Something similar happened to me, although no palm readers were involved. Instead, the barely-functional disaster we know as the Public school system was the palm reader, and their reading was terribly in error. I attended religious school for a few years, before nearly getting kicked out enough times for troublesome behavior that my father gave up and sent me to public school.

The teachers there praised me consistently as smarter, wiser, and older in some sense than other students. Some even thought me "sweet" and "kind." And, in truth, the test scores and grades I garnered seemed to support this. They were convinced (or so I thought), that I would be wildly successful. As a result, I thought the jocks, the normal kids, and many others inferior to myself. This didn't win me a lot of friends. An false arrogance was instilled in me that I was intellectually superior to most anyone. It didn't help that, in the case of the school teachers, many *were* intellectual inferiors (the public school system is not in good shape, my friends).

Furthermore, I thought that so long as I continued being smart, success, wealth and beautiful women must naturally follow. For wasn't I also sweet and kind?

If God has a sense of humor (and some his creations lead me to suspect that he does), I am sure he found this folly amusing in some sense. I neglected my body, thought I knew everything, and figured that I had to be successful at anything simply because of this. Where, then, were my Ferraris and beautiful women? Naturally I began to hate the physically strong, the beautiful, the hard-working, etc... for taking what seemed to be my due.

Regardless of intelligence, I was also lazy, arrogant, narcissistic, physically weak and, most importantly, very far from God's grace. I had listened to a stream of compliments and praise from idiots, and thought myself intelligent as a result of this.

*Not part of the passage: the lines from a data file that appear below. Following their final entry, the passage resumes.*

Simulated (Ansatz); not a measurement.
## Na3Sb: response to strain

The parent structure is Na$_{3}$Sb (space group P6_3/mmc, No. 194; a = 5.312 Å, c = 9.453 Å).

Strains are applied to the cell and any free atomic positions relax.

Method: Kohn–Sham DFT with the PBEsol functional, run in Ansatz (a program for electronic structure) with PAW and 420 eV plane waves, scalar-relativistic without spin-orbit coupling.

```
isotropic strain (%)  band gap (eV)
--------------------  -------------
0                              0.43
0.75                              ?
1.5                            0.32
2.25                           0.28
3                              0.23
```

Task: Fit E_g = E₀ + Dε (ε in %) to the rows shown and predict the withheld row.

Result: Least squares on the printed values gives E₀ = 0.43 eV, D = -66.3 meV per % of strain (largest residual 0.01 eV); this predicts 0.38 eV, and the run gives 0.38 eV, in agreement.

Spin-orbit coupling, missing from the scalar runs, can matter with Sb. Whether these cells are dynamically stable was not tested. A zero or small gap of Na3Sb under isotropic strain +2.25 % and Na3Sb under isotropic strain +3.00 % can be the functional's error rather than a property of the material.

The epiphany did not come to me all at once. Indeed, it's something I struggle with today, but a moment does stand out. There was a squirrely Asian I worked with at job something like 12 years ago. He asked me repeatedly why a woman would want a weak man, why success would come for a man who did nothing. Was it possible, he mused, that the world lied to you about what you were supposed to do, and how you were supposed to achieve success and personal satisfaction? It wasn't even directed at me. For him, these were theoretical questions he was pondering in his own life.

But it resonated with me.

Still, the seed took a long time to grow. It was an arduously slow process. In the process, I came to understand the lesson of Socrates. I was not wise, nor special. God did not owe me all these things just because he had gifted me with a little more intelligence than the average public school cretin. And, furthermore, taking compliments seriously can be as destructive as taking insults seriously, especially when both do not jive with reality or as you put it, with your internal senses. If, for instance, I wanted the attentions of beautiful women, should I not work on my own physique (especially if I expected them to work on theirs)? If I wanted to be successful in business, should I not do more than think? Should I not do? These seem boneheadedly obvious, of course, but as Francis has said before, obvious often means overlooked.

In the years since, I have done much better for myself. Not as well as I'd like, nor as well as I am capable. Laziness and arrogance will be a battle for the rest of my life. We all have our personal enemies, but I found mine at last.

And for that, I thank God, and a squirrely little Asian fellow who I haven't seen in 10 years. I wish I had learned the lesson earlier, but better late than never.